We’ve seen this movie before. Media hypes up gymnast right in front of Olympics and the egg cracks. Today it was Simone Biles.

Featured image by diema from Pixabay

Today the news is all a tither about Simone having to bail. Physically fine, mentally not okay.

If you are of a certain age, you remember a pretty young blonde girl the media hyped relentlessly. Doing a big spread with her by the balance beam because she was the world’s best on it or something like that. She was the new hope after Mary Lou Retton got out of competition.

Honestly I don’t remember her name. I remember the big video spread the media did on her. Proper lighting, all staged, designed to showcase. Sure kid, no pressure.

The balance beam was supposed to be hers and hers alone. All the commentators hyped it. Right out of the gate she fell.

Guess what?

The very next day a rather hastily put together looking video spread on one of the other girls on the team was splashed all over the broadcast.

Some years later there was another Olympics or World Games or whatever. This girl and Mary Lou Retton were invited to be with the girls gymnastics team on the floor. All of the girls flocked around Mary Lou for advice and praise. They seemed to shun this girl. The scene sticks with me because I remember the tragic hurt look on her face and the quote she gave when the microphone and camera were shoved in her face.

I don’t want to be remember as the girl who fell.

I feel bad not remembering her name

She’s probably glad I forgot it. The Internet certainly seems to have mostly forgotten it. Hey, I can understand. You were built up to be perfection incarnate and the pressure made you crack, or simply lose focus. You could have fallen every day in practice and the world would never have known. There on a world stage and in front of global media, you fell on the event you were supposed to own.

My abject apologies if I have the wrong video here. I seem to remember a much younger girl. The comments by the commentators in this video seem to match the story I remember though.

I think this was the girl and thing I remember

Now to Simone Biles

So, we have a big video spread at the start of the Olympics and they actually have Simone Biles with a Goat. The interviewer asks her

Can you be beaten?

Yeah, no pressure kid. We’ll just put this ear worm in your mind that you can be beaten right in front of the Olympics and expect you to ride it out. The media did something similar with the other girl. It rattled her.

People make claims to know what will rattle you. They claim to have fool proof methods of installing fear. Fellow author Gregory Lamb has written about fear on this very blog. Fear comes from within. The cruelest fear does anyway. That’s the fear you can’t get away from. One word can set it off. You can hide it from many, but when your confidence is shattered, it shows.

I don’t wish to shame or humiliate the girl in the above video, but I do hope some of you watched it. When your confidence gets shattered and you try to power you way through, this is what happens.
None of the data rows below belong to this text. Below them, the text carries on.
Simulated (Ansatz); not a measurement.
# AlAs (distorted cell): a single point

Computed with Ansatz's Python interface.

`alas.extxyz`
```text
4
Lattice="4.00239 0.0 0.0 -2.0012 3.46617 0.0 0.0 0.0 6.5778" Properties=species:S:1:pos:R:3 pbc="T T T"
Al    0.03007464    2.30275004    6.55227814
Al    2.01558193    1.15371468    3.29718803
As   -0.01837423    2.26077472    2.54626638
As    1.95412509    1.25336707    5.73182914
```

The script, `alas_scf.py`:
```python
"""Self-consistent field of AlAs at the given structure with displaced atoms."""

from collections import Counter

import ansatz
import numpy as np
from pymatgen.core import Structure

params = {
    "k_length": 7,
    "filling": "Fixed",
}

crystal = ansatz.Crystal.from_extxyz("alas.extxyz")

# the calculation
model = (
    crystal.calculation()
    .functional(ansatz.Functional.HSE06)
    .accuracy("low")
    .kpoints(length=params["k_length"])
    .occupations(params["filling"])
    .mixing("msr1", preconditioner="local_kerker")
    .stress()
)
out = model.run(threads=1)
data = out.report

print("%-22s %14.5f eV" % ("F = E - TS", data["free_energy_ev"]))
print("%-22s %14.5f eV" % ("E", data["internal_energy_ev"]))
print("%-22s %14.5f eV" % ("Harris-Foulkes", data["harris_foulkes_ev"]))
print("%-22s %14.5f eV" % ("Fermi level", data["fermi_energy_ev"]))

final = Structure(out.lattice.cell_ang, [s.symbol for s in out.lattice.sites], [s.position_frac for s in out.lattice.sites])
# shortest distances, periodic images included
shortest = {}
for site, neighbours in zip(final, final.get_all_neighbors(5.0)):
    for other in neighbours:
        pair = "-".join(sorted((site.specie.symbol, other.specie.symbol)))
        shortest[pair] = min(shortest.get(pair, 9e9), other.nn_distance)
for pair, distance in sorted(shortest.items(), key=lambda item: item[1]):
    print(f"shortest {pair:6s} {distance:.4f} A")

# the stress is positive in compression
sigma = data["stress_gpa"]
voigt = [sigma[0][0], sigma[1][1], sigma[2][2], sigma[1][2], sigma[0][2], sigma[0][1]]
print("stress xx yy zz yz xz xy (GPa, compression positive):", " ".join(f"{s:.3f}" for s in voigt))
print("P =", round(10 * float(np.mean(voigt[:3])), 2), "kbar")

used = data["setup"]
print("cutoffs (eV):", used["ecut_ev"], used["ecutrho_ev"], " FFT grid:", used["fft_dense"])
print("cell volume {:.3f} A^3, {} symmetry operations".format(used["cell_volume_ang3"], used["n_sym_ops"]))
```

Simone Biles is an astounding athlete. I’ve yet to watch the event, but all I’ve read said she managed to gracefully bail out of difficult moves without splashing herself on the mat. Then she bailed out of the team event hoping someone could step up. Rattled is rattled boys and girls. How it happened doesn’t matter at this point. That’s a conversation to be had before the next Olympics. A conversation about reigning in the media and the marketing.

At this point the most important question is can

Yes, can she get her confidence back? Can she continue in the sport? Can “The GoAT” go out on a high note?

That’s the question now. Can.

A possibly more important question is “Can the girl (woman now) from the video reach out to Simone?” If I’m remembering the wrong girl can the girl (woman now) I remember actually reach out to her?